Continuing on the
previous post analysis of the
lz4demo's current framing format, another side-effect created by this simple format is "
latency".
Since the fixed block size is 8MB, the codec must wait for the first block
to be completely filled before starting any decoding or compressing operation. It effectively defers processing by a few microseconds.
This issue may not seem large, especially if underlying I/O is fast. Nonetheless, not all I/O are fast, and even in such cases, an 8MB "starting time" is bound to be measurably worse than a 256KB one for example.
As a consequence, a framing format with a smaller block size would offer better and smoother processing throughput.
Which
leads us to a last and important issue : independent blocks.
While
this strategy is good for simplicity and multi-threading, it's bad for
compression : it translates into a worsened compression ratio on the first
64KB of each block.
With block sizes of 8MB, this effect is
negligible (affecting compression ratio by less than 0.1%). However, the
smaller the block size,
the worse the side-effect. With small block sizes, this effect can no longer be neglected.
Therefore, should the blocks remain independent ?
Indeed. By
making the next block depending on the previous one,
it nullifies the problem of worsened compression ratio. But it
also makes it impossible to decode a compressed block independently,
with negative consequences on multi-threading and partial decoding
capabilities.
Is that really an issue ? Well, it really depends on the use case.
In many circumstances,
such as simple file compression or stream compression, it does not matter,
since data is encoded and decoded sequentially anyway. Throwing away the
capability to multi-thread decompression seems bad, but in fact, most of the time, I/O is unable to
cope with LZ4 decoding speed (around 1GB/s). So a single decoding thread is enough to handle almost any I/O load.

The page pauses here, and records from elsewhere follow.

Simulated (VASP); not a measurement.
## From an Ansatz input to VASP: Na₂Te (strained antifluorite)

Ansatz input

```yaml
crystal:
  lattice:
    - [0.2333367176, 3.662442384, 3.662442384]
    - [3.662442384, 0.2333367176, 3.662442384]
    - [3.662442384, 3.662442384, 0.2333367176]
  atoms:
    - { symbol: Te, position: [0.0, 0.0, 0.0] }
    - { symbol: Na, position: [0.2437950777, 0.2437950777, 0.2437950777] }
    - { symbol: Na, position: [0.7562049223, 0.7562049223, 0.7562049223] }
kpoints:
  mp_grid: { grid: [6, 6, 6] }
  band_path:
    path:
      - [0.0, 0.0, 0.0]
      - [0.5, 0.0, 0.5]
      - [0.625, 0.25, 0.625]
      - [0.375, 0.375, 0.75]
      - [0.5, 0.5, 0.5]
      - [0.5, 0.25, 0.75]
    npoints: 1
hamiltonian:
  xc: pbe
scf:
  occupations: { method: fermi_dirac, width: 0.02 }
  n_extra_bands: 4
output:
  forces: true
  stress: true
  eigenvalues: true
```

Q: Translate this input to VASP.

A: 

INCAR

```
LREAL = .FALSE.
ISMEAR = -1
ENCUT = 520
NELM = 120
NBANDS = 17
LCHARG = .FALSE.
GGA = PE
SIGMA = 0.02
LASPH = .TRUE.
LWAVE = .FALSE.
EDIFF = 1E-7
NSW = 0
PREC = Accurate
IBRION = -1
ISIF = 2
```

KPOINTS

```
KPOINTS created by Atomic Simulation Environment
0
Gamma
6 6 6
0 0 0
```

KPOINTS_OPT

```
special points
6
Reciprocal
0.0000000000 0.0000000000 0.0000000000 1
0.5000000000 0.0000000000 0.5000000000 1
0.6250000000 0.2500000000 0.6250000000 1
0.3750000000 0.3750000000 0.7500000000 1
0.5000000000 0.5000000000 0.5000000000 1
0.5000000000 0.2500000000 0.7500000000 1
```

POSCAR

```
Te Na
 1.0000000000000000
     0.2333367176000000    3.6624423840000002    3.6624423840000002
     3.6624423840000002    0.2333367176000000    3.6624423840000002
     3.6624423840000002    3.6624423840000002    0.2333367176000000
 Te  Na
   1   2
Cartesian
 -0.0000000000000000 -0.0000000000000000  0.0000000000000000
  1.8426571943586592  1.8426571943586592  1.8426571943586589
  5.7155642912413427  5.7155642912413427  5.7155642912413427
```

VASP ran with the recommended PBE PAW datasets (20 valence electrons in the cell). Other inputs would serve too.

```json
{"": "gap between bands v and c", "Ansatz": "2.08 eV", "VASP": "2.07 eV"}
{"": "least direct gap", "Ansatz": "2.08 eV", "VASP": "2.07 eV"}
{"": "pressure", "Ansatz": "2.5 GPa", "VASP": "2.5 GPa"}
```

Since there is little need for partial decoding, nor for
multithreaded decoding, the compression ratio gain looks more useful.
There is just a little remaining problem :
While the decoding function will need few adaptation to handle this new use case, most of the complexity being located into the buffer manager, the compression function on the other hand has to be adapted.
While each block were independant, compression could start with a pristine clean reference table.
But
with sequentially dependant blocks, the initialization becomes more
complex : the previous 64K needs to be copied in front of the next
block, and then loaded/hashed into the reference table, before starting compression. It obviously costs CPU and time.
A variant is to just "translate" the references already loaded into
the table as a result of compressing the previous block, but it's limited to "single thread" scenario.
OK, but now that we can reference data from previous blocks, how far should we go ? The natural maximum distance is the "copy window size". This size is, by default, 64KB for LZ4. But it could happen that the receiving end of the compressed stream has not enough memory to store that much data. In such case, the compressor must be careful in not using references beyond the memory capacity of the receiver. In other words, it must deliberately discard long-distance copy operations.
Should such a use case be part of the generic framing format or not ?
My answer would be : it's okay, as long as an easy solution can be found.
How could that work ? Once again, let's focus on the decoder side.
I'll imagine a controller with only 4K memory available as buffer.
A simple way to handle such case is by dividing this space into 2 parts : 2K for the "previous block", and 2K for the "block to decode". So we end up with :
- Block size = 2K = memory limit / 2
- Maximum copy reference = lower limit of previous block
Obviously, there are other possibilities, such as cutting data into even small parts (for example 1K blocks) and having a back reference of up to 3 previous blocks. But as a first approximation, it seems these variant will provide almost equivalent results while being more complex.
This situation can be summarized with a simple rule : never reference data beyond one block distance.
With only this simple rule in place, it seems the default LZ4 framing format could be made compatible even with environments with severely limited RAM, provided the encoder selects a suitable block size.